By allowing the Left to immolate themselves by trying to turn every issue he tackles into a negative Trump is setting the stage for a post-mid-term ratcheting up of his domestic policy agenda.

And, I think, he’ll get a very sympathetic ear from Obrador on marijuana legalization.  Trump has already begun the about-face about legalizing cannabis.  Back in April he unilaterally abandoned the federal policy on a crackdown on recreational cannabis use, removing the inter-governmental stress between federal and state law.

President Trump personally directed the abrupt retreat, which came at the behest of Republican Sen. Cory Gardner of Colorado. White House officials confirmed the policy shift Friday. Trump did not inform Atty. Gen. Jeff Sessions in advance of the change in policy, an almost unheard of undermining of a Cabinet official.

Gardner was incensed in January when the Justice Department announced that it was rescinding an Obama-era policy that directed federal prosecutors not to target marijuana businesses that operate legally under state law. The senator had blocked Justice Department nominees in retaliation.

And he told Jeff Sessions to stuff his outdated and insane ideas about pot and shove them.  But, now is not the time to spend one erg of political capital on cannabis legalization.   Not when there are so many other things that are pressing geopolitically.

But, looking ahead past the mid-terms and giving Obrador some time to get settled into the office, Trump will be able to revisit this issue and clean up a number of dangling issues.

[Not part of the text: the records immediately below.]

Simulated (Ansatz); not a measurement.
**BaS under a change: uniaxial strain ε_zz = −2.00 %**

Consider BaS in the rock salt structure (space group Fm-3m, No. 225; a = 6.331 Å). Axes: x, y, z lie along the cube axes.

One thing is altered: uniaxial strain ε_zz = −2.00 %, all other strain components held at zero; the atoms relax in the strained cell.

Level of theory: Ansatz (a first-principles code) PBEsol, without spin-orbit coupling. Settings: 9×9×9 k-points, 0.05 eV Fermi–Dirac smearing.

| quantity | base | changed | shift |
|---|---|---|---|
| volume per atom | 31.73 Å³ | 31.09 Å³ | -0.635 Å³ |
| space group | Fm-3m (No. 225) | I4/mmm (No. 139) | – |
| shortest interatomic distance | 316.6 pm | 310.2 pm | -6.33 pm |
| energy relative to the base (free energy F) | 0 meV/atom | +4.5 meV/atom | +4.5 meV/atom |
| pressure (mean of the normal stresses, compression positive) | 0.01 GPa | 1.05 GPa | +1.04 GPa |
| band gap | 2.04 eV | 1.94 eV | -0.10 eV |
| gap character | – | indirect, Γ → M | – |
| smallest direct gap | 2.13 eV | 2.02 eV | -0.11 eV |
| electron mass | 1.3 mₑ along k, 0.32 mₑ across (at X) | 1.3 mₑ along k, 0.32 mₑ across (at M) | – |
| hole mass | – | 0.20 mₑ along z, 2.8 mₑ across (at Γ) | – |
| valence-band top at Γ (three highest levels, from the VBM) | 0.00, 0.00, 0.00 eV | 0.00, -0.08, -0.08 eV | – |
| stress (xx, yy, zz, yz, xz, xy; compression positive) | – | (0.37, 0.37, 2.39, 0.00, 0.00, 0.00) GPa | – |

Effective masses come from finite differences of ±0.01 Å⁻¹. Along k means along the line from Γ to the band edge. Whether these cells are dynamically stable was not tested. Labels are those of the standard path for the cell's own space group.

He can’t fire Sessions until after he gets a real majority in the Senate, not the fake one he has today.  If that occurs, and the odds are very good (c.f. the Democrats’ implosion above), then he’ll be able to get someone on his side through the confirmation process.

And you can bet a lot that cannabis legalization will be something the Democrats try to pin any AG candidate on.

And, back to Obrador, there is not one thing holding back a successful shift in Mexico’s future than a coordinated attack on the drug cartels’ power.

And what better way to start than legalizing cannabis?

So, today marks the possibility of a new era in relations between the U.S. and Mexico.  One where two outsiders can coordinate policy to attack the core issues creating tension.  My wife visited Mexico last year as part of a scouting trip in case we decide to ex-patriate.

And it’s very clear Trump is not popular with most Mexicans, and with good reason.  But, at the same time if he embraces Obrador’s reform plan and supports him then that attitude could change very quickly.

In the short-term, however, markets will react badly to all of this.  The Peso will continue falling as global trade collapses thanks to Trump’s war on the European Union.  No emerging market will be spared.  But, that also means there will be quite the opportunity opening up in 2019-2020 if Obrador is truly as advertised and Trump has created the power base he needs.